Maybe a psychologist would yawn at this – I’m sure I’ve heard it preached a thousand times – but I’d fogotten it lately:
One of the primary tasks of adulthood is deciding which voices get to stay in your head.
I’ve done a lot of exhausting, exhilarating work on this in the past, confronting those ghosts squatting in my home, inviting their nasty friends to parties at 2 A.M. Of course I’d let them stay because they knew how to skulk around the edges of my vision, and because they were terribly, terribly frightening. But when you screw your courage to the sticking-place and put on your boots and go up to the attic to confront them in hand-to-hand combat – they might still say horribly painful things but, looking at them directly, you see they have no bones. The voices that have claimed authority over you are glorified puddles of sound and memory. One by one you look at the middle school bullies, the coaches with their own sad pasts, the grotesque cartoons pretending to be your parents at their worst; you calmly inform them that their presence will no longer be tolerated and, eventually, you watch them dribble away through the floorboards.
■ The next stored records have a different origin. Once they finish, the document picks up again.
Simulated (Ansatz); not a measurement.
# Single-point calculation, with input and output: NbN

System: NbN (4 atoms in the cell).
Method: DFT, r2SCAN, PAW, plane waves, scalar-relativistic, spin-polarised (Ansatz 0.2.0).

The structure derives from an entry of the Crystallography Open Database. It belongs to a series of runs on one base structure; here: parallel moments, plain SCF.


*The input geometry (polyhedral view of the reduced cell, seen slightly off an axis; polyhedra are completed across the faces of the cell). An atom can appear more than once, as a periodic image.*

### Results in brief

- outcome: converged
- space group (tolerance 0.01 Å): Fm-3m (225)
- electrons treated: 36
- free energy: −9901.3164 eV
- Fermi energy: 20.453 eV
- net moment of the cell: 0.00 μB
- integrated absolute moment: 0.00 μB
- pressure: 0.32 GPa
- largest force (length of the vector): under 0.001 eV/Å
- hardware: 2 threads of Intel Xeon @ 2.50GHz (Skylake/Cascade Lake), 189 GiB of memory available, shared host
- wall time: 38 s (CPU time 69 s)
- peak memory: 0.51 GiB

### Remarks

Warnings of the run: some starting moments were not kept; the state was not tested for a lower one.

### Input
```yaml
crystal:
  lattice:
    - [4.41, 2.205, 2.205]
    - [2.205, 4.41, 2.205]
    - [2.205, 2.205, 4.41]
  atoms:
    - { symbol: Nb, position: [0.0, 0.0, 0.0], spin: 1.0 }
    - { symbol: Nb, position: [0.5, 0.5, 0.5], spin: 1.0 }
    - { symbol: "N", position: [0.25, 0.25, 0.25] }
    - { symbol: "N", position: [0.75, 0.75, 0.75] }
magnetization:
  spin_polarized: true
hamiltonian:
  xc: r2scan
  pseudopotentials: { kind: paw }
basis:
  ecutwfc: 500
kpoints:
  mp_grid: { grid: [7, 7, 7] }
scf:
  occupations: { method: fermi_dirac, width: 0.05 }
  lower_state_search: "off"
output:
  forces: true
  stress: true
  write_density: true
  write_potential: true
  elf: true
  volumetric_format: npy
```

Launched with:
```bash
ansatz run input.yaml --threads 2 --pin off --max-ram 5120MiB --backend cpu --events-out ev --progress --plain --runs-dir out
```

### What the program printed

Then you forget how hard it is when the voices do have bones.
I’ve done some academic work on virtue ethics, which says that the things we do and the groups we join shape us fundamentally as human beings. There’s all kinds of research about this, theorizing and scientific studies alike, all these people thinking about what this basic truth means to us, and especially what it means for education; but what I wish someone had taken the time to distill down for me back when I was eighteen and worried about school is this. The voices you listen to day in and day out will always, always take up residence in your head.
The voices I’ve read in books and sat under in lectures for the past two years have been different from the voices that used to talk to me about God. I wanted to hear from a new set of people, and I’m glad that I did. I’m grateful for their presence with me, the ways that they have expanded my view of the world and posed questions about God I hadn’t thought to ask before.
Yet they didn’t often draw me towards the God who captivated my heart and mind in earlier years. They didn’t often nurture the mystic in me, the pray-er who was born in a barely-remembered year when a Sunday School teacher said Jesus came to have a relationship with you. That naive wonderer wasn’t really invited to the conversation. My teachers said, “worship brings us closer together as a community,” which is true, but they didn’t say worship delights the heart of God because God is eager to be delighted. They said, “God is on the side of the poor and oppressed,” which is true, but they didn’t often say God is with all those who hurt. They said, The Creator loves all creatures, but they didn’t bother with the truism we all need to hear every, every day – Jesus loves you.
It wasn’t exactly these academics’ job to take responsibility for my spirituality. It’s just that I didn’t have much time or space for any other voices amidst the joy and intrigue, pain, confusion, and discomfort of studying mysteries, wrestling with tradition, confronting injustice every day. Theory, vocabulary, confusion, accusation, discord, and doubt took up residence in my mind and battled daily with testimony, hope, trust, humility, simplicity.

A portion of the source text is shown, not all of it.